Australian carrier Qantas ended the year by stuffing coal in the stockings of its Frequent Flyer program members.
The 4.1 million members of the airline’s loyalty program were notified late in 2004 of program changes that have been described as a “spit in the face” by the Australian Consumers Association.
The changes, most of which are due to be implemented on May 25, include some reductions on points required for short-haul flights, but also include increases on long-haul award travel, as well as restrictions on upgrades.

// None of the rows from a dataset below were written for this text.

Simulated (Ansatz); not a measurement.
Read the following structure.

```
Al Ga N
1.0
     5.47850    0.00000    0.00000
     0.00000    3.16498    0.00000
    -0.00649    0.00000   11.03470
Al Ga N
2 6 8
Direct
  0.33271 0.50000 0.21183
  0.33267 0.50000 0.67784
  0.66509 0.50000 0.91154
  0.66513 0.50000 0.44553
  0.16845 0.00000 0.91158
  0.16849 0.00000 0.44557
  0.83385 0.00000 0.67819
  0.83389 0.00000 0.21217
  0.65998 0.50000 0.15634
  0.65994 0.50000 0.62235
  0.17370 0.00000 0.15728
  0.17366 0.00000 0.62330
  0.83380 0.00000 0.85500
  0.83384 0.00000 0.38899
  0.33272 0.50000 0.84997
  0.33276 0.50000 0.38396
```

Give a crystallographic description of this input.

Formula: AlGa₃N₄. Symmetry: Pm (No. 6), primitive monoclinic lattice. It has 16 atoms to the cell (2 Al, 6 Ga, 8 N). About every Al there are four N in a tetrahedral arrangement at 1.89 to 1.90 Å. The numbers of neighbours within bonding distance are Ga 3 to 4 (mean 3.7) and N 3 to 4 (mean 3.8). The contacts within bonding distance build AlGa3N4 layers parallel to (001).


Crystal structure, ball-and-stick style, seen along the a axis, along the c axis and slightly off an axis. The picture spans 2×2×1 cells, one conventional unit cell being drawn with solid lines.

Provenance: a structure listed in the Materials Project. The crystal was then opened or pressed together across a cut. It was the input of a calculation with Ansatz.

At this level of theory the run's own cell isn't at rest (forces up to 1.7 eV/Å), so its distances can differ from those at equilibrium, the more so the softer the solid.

Qantas attempted to take some of the sting out of the changes by announcing immediate positive changes to the program. For example, members may now transfer a minimum of 5,000 and a maximum of 100,000 points to an eligible family member once every 12 months. Members may also “top-off” their accounts by purchasing a minimum of 500 and a maximum of 20,000 points in order to achieve desired award levels. And beginning in May, one-way awards will be available.
But what has the kangaroo community hopping mad are the other changes slated to kick in in May.
Qantas has designed a new award table based on 10 zones, which ostensibly matches more closely the points required with the distance traveled. For some shorter flights, that means a nice reduction in points. For example, under the new system, a roundtrip flight between Melbourne and Sydney would cost 16,000 points, down from the current 20,000.
However, other intra-Australian award levels have increased. Perth travelers, for instance, will see a roundtrip economy ticket to Sydney increasing 6,000 points to 36,000 points, and business-class redemptions rising from 45,000 points to 72,000 points.
And long-haul flights seem to have increased the most. A roundtrip economy-class redemption from Melbourne to London increases from 110,000 points to 128,000, while a business-class ticket rises from 220,000 points to 256,000.
Upgrade restrictions will be implemented as well. Perhaps not surprisingly (as many other programs have seen fit to do this), upgrades will no longer be available from discounted fares.
Confirmed upgrades on international flights will no longer be available. If you hold a paid and confirmed ticket, you can register for an international upgrade from 90 days to 24 hours before departure, and will be notified of your success or failure at check-in.
In addition, the program will stop awarding upgrade credits for every 450 status credits earned. Instead, members will earn a “loyalty bonus” of 5,000 points.
Finally, Qantas will charge a 2,500-point “Assisted Award” fee for all award bookings made with the help of a customer service representative.
Not surprisingly, many members are fuming.
Norm Crothers, deputy chief executive with Australian Consumers Association, said it was unacceptable to devalue points accumulated.
“Frequent flyers would be justified in being disappointed,” he told the Australian press. “The whole thing is supposed to attract customer loyalty, and what they do is spit in your face. I’m sure it will deter people (from using the program).”
A Qantas spokesman said the decision “rebalances” the system to reflect present pricing.
“It hasn’t been updated for over three years, and some of the aspects of the program didn’t correctly reflect the pricing and the changes in competition,” the spokesman said.